Atomic operations on ARM

lepbtetfmvbz@xxxxxxxxxxxxx (Jyri Sarha) · Fri, 1 Feb 2008 15:22:14 +0200 (EET)

Hi,

I have written inline assembler implementations of pa_atomic
operations for arm for ARM6 and above. For compatibility with older
ARMs I have also written versions using ARM-Linux kernel helper
functions (see http://0pointer.de/blog#atomic-rt). 

The both implementations run almost perfectly now. However there is a
thing to note about compare and exchange implementations for 
ARM6 and above. The semantics of the usual ARM ldrex-strexeq instruction 
sequence is not identical to x86 implementations of the same thing, e.g.
the exchange is not totally atomic after all.

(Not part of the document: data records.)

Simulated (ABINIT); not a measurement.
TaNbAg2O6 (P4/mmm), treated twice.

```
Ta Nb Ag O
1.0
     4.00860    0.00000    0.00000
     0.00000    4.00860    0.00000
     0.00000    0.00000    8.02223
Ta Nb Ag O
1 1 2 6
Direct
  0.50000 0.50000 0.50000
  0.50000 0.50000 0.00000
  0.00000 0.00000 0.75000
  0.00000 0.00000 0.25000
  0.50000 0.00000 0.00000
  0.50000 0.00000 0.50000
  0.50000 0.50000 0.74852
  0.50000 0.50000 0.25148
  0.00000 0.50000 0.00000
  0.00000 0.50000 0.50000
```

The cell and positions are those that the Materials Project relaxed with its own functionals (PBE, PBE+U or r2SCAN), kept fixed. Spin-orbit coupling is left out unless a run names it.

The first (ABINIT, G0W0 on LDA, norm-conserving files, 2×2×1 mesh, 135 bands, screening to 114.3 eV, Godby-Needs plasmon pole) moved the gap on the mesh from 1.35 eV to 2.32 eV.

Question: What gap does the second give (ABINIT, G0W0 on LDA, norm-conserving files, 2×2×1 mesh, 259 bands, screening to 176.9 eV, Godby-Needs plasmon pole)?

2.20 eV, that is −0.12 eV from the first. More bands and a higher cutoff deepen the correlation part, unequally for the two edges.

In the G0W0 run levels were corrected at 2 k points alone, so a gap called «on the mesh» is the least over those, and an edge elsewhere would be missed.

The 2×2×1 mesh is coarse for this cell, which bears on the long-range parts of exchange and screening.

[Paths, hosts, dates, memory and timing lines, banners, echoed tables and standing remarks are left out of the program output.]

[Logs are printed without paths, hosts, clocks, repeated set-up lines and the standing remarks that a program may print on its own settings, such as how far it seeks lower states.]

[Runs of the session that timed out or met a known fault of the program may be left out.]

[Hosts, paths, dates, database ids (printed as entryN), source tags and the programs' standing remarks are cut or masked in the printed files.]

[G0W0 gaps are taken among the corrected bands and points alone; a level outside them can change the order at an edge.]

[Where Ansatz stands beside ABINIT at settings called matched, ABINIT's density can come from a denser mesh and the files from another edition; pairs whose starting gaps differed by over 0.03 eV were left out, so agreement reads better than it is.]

The strexeq-instruction has two conditions the equality to the old value 
and the exclusiveness of the operation (e.g. if the value in memory was 
tampered between the operations). The operation fails if either of
these conditions fail, e.g. the value in memory is unchanged. So it is 
possible that the old-value-condition is met, but the exclusiveness- 
condition fails, but even the tampered memory value would meet the 
old-value-condition.

The above applies also to kernel helper implementation of atomic exchange 
for ARM6 and above.

Because of the above problem (I suspect) this assertion in pulsecore/async.c 
fails sometimes under heavy load:
    /* Guaranteed to succeed if we only have a single reader */
    pa_assert_se(pa_atomic_ptr_cmpxchg(&cells[idx], ret, NULL));

The assertion failure has happened with the both kernel helper and inline asm 
versions (they are identical in ARM6 environment anyway). The failures
are not very common thou.

The atomic compare and exchange can also be written in a way that it retries
the operation if the exclusiveness-condition fails but the equality-condition
was ok, which would resemble real atomicity more. The inline assembler version
would then look like this:

static inline int pa_atomic_cmpxchg(pa_atomic_t *a, int old_i, int new_i) {
    unsigned long not_equal, not_exclusive;

    pa_memory_barrier();
    do {
        __asm__ __volatile__("@ pa_atomic_cmpxchg\n"
                             "1: ldrex  %0, [%2]\n"
                             "   subs   %0, %0, %3\n"
                             "   mov    %1, %0\n"
                             "   strexeq %0, %4, [%2]\n"
                             : "=&r" (not_exclusive), "=&r" (not_equal)
                             : "r" (&a->value), "Ir" (old_i), "r" (new_i)
                             : "cc");
    } while(not_exclusive && !not_equal);
    pa_memory_barrier();

    return !not_equal;
}

A similar kind of external loop can also be added to kernel helper
function, but if the kernel helper in fact makes a systemcall it is
unnecessary. I wonder if all this is worth the trouble. 

So what should be done?

1. Change the above line in pulsecore/async.c to use pa_atomic_store
instead and try to look if there are other similar places.

2. Write loops like above to ARM specific implementations atomic
compare and exchange.

Any way I'll produce a proper ARM atomic ops patch as soon as I am happy 
with it. However it may take a while because I am still only learning
the autoconf magic and I have some other tasks I should take care of too.

Cheers,
       Jyri

// Jyri Sarha -- my.name at nokia.com